Most Valuable Player Award – David Wright
There is little contest to oppose David Wright as team MVP. Harvey put up ridiculous numbers in his sophomore season, but Wright helped the Mets every day while Harvey only helped every 5th day.
With a .307 BA, a .390 OBP and a SLG of .514, there is no question that David was the most prominent offensive force the Mets had. It is hard to judge him on his RBIs considering the team often did not put any RISP on for him, but the 95 times he came to the plate with RISP, he drove in 31 runs at a .284 clip.

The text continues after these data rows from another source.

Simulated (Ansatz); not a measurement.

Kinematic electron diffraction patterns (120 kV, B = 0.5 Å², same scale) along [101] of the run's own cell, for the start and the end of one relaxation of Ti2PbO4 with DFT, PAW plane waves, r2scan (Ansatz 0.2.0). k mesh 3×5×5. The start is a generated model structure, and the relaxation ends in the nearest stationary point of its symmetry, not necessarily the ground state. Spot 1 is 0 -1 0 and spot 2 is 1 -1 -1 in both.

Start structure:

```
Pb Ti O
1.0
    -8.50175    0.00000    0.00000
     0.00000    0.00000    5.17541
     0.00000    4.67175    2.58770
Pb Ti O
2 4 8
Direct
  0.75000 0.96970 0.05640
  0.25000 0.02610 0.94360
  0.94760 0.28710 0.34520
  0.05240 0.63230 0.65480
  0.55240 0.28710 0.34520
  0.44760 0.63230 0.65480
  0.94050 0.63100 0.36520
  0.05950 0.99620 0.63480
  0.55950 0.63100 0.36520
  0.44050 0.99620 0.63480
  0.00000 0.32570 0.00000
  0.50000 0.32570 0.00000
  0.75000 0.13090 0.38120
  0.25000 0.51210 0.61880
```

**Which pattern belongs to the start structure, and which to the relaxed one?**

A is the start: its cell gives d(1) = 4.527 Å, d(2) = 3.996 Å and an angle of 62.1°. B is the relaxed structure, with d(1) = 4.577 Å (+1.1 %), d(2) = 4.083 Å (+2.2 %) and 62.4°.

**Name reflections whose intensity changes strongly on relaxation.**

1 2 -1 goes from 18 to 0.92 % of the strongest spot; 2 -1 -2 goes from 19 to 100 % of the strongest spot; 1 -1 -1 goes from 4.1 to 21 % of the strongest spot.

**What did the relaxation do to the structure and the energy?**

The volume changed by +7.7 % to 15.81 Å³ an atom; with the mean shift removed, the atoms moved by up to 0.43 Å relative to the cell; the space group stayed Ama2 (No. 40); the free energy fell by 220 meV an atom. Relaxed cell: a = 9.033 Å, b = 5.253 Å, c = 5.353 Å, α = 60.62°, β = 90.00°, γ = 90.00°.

He hit a respectable 17 home runs, including two memorable ones: one to tie the first game of the Subway Series in May and one to tie the game in the top of the 9th off of Craig Kimbrel at Turner Field (the Mets would go on to win that one in extras). As for the defensive side, he arguably had another gold glove caliber season, which, when paired with his offense, earned him the starting spot at third in the All Star Game.
Despite the injury that took away nearly two months of his playing time, Wright had another solid season at the hot corner and at the plate, earning him the title of MMO’s 2013 Mets MVP. (Steph)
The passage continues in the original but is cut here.